Carlos Soto, Exanis Consulting

Oil and gas leaders are aware, now more than ever, that the need to remain competitive depends upon the proper and early implementation of technology.

The approach of cutting costs while focusing on technology that maintains a competitive edge within oil and gas can be achieved through focusing on certain areas.

Cloud Computing: Migrating services to the cloud is a maturing technology that has shown to not only reduce capital expenditures but improve operational efficiency by better aligning resources and streamlining collaboration. From an infrastructure standpoint, these efficiencies include more fully utilized hardware as workloads share infrastructure which often results in lower power costs as less servers are running idle and a lower number of employees to manage this infrastructure. From a software standpoint, subscription-based cloud applications come at a fixed cost without the need for software updates and maintenance all while providing increased accessibility for its end users.

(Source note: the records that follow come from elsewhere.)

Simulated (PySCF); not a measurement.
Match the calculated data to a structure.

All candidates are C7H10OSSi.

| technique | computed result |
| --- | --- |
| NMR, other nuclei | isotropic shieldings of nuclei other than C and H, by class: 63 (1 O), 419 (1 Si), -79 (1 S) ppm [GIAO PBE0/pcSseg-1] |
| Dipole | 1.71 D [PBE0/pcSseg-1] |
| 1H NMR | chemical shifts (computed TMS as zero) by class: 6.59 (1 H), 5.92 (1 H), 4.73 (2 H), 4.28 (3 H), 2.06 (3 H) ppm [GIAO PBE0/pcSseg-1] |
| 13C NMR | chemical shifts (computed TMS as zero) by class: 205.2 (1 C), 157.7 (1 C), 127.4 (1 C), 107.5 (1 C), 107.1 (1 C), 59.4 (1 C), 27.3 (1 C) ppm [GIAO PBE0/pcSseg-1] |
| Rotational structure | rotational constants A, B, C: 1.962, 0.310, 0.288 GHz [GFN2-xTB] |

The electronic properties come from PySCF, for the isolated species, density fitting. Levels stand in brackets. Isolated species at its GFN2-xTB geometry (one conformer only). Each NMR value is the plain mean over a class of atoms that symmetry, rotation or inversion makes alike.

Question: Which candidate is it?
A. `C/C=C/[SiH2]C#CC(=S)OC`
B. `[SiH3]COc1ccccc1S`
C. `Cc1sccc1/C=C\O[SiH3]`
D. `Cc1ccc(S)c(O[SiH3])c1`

Big Data: A well-established cloud infrastructure, whether hybrid, private or public provides a gateway to Big Data integration. With a well implemented Big Data infrastructure, oil and gas companies can improve operational technology that better captures equipment performance, well productivity and a myriad of data from the reservoir and a well standpoint. Adding to this list of data are the captured data around geological and geophysical activities surrounding exploration, health and environmental safety. Sifting through the data and connecting the dots to action items and takeaways remains crucial in an oil and gas company’s ability to predict business outcomes and to make real-time decisions that help them outperform their competitors.

Information Technology Service Management (ITSM): A well implemented ITSM system not only eliminates overhead but also produces increased interoperability efficiencies by driving employee productivity and help coordinate business objectives for optimal performance. The use of ITSM helps to leverage an organization’s IT framework for greater user satisfaction. ITSM creates more effective cross-functional transparency; it also inadvertently creates an opportunity for continual service improvement. The innovative nature of ITSM will allow consistent self-improvement across operational functions for increased productivity and a cost-justified infrastructure.

A lot has been said to compare the recent downturn of the price of oil and gas to past nightmares experienced in years such as 2008, 1982, 1979 and 1973. As we in the industry prepare to line up 2015 behind this macabre list of years we would like to forget, let’s acknowledge something that some of us didn’t during those other downturns. The real GDP, the role of technology, the regulations and the very nature of organizational structures are in many ways radically different now than they were during these last downturns.

For starters, we are no longer in a national or global recession. It’s not ideal, but the economic landscape is not as bleak as it was when compared to the recessions of 2008, 1982 or even 1973. Additionally, we are dealing with the transformative nature of new technologies, many of which have helped reduce threats during the Great Recession and prevented a full economic calamity. This is the time to seize the opportunities that ensure an oil and gas organization hits the ground running once the demand for production returns to desired levels.

J.D Rockefeller once said that he always tried to turn every disaster into an opportunity. With a balanced approach at achieving peak operational efficiency and a targeted investment approach within technological services, oil and gas companies can better weather the current climate and better align their resources to lead the industry once the downturn ends.